The growth of the Soviet penal system coincided with the peak of the industrialization campaign, which required hard currency for the purchase of machinery and other industrial goods from Western countries. One was to obtain such currency was through the extraction of precious natural resources. Yakutia (today, the Republic of Sakha) provided the bulk of Russia’s gold and diamonds. As mentioned in Martin Lewis’ post, the climatic conditions in northeastern Siberia are extremely harsh, with the average January high temperature of -44.9 F (-42.7 C). While gold mining started in this area in the mid nineteenth century, it long time remained capital-intensive and unprofitable, with appalling working and living conditions for the miners. Their hardships led to the infamous Lena massacre of 1912, when striking goldfield workers were shot by the tsarist army, resulting in hundreds of dead and wounded. However, the conditions that prompted massive protests in 1912 were quite comfortable compared to what awaited their counterparts in the Dalstroy camps. The majority of Gulag prisoners in the gold and diamond districts faced meager food rations, inadequate clothing, overcrowding, poorly insulated or heated housing, atrocious hygiene, and inadequate health care. Political prisoners were also subject to constant victimization on the part of blatnye, hardened professional criminals who received preferential treatment from the guards and were often employed as by camp administration as another tool for tormenting “politicals”, both mentally and physically. According to Adam Jones’s Genocide: A Comprehensive Introduction,

“It was these Siberian camps, devoted either to gold-mining or timber harvesting, that inflicted the greatest toll in the Gulag system. Such camps can only be described as extermination centers… The camp network that came to symbolize the horrors of the Gulag was centered on the Kolyma gold-fields, where outside work for prisoners was compulsory until the temperature reached −50C and the death rate among miners in the goldfields was estimated at about 30 per cent per annum.” (p. 195)

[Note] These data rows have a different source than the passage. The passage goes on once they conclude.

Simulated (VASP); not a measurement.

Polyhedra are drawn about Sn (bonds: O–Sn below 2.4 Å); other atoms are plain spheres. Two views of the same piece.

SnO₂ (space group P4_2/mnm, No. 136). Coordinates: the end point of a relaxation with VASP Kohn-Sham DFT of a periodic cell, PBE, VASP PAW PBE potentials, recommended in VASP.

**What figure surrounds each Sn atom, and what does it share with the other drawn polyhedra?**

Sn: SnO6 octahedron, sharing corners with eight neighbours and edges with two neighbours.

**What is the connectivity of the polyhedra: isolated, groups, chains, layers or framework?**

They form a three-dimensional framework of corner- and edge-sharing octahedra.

Besides gold mining, Gulag prisoners cut timber; mined coal, iron and copper ore; built factories and hydroelectric dams, roads, and cities. They erected metallurgy plants in Norilsk that produced nickel, copper and platinum, and a steel manufacturing giant in Nizhny Tagil. They also laid a number of railways, including Salekhard–Igarka Railway and the never finished Sakhalin tunnel. Several major Soviet cities in Siberia were laid and built by Gulag prisoners: Komsomolsk-on-Amur and Sovetskaya Gavan in Khabarovsk Krai, Nakhodka in Primorsk Krai, Norilsk and Dudinka in Krasnoyarsk Krai. At its height, the Gulag system produced “a third of the country’s gold, much of its coal and timber, and a great deal of almost everything else” (Applebaum, p. xvi). According to other sources, the Gulag system at its height produced about 3% of the country’s GNP.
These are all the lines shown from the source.